Well-known man of fashion contests the blue business shirt
"Danish men should be bolder," believes David Krarup. From his specialist menswear shop in Copenhagen, he encourages men to swap the blue uniform for colours. It's an uphill battle.
The shop itself is a study in style: from the busy street, three narrow, two‑storey‑high windows display mannequins in not‑so‑business‑like suits, and the moment you step inside, you’re transported to Savile Row in London.
All along the wall, a few hundred suits hang, arranged by colour.
On the floor are racks of Italian cardigans, vintage wooden glass cases with accessories, metres of shelves displaying cufflinks, suspenders, stockings and underwear as well as racks of self-tie bow ties and fashionable scarves.
Right in the middle are two slightly worn, brown leather armchairs with wings, a couple of small tables and a matching sofa on top of an old rug. The shop extends from the ground floor up to the first, where a spiral staircase, in the same well-worn style as the furniture, leads to a gallery spanning the entire shop. And up here: more suits. A chandelier hangs from the ceiling – right next to a bicycle.

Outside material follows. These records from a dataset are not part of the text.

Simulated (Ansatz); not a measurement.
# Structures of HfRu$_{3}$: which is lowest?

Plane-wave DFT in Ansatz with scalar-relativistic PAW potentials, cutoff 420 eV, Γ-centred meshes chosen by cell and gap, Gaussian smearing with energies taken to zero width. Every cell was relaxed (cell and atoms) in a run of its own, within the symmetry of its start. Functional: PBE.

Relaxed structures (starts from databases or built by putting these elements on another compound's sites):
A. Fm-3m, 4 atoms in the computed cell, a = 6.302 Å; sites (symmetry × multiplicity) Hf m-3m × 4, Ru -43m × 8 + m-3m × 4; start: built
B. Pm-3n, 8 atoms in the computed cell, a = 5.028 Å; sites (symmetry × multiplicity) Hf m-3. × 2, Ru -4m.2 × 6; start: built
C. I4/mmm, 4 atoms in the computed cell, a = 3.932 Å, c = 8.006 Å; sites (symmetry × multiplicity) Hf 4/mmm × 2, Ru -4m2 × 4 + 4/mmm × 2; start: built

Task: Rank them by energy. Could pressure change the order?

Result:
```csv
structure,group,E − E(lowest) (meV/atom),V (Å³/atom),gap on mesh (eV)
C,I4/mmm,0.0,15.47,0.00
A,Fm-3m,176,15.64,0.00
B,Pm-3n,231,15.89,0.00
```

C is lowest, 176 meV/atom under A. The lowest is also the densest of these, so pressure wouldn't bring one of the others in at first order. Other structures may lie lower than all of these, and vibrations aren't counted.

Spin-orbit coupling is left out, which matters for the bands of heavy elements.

In short, a place of business mixing the style, atmosphere and charm that an above-average menswear shop should have.
“Terribly impractical”
But why do the pen-pushers appear to prefer dark suits with blue or white shirts when there are so many beautiful and exquisite clothes to wear?
“I think we need to go back to the time of uniforms. Not to explain the blue, but to explain the white. That's where it started. The finest shirts were white, and that whole world laid the groundwork for what we see today," he says.
The colour blue has since become a kind of compromise between the formal and the practical – or at least what is thought to be practical. Because actually, the blue shirt is a pretty bad choice to wear for work.
David Krarup fetches a glass of water, picks up four shirts – one white and three in different shades of blue – and places them on a small table.
“A blue shirt is terribly impractical. The tiniest drop shows. I don't call it water, I call it heat. "If you give a presentation in a blue shirt, it'll quickly show," he says, dipping his fingers into the water and letting a drop fall onto each of the shirts.
The effect is striking: On the blue shirts, the water is extremely visible; on the white one not so much. Yet the colour blue has been fully embraced by the business environment. One explanation may be found in Denmark's history as a trading and maritime nation.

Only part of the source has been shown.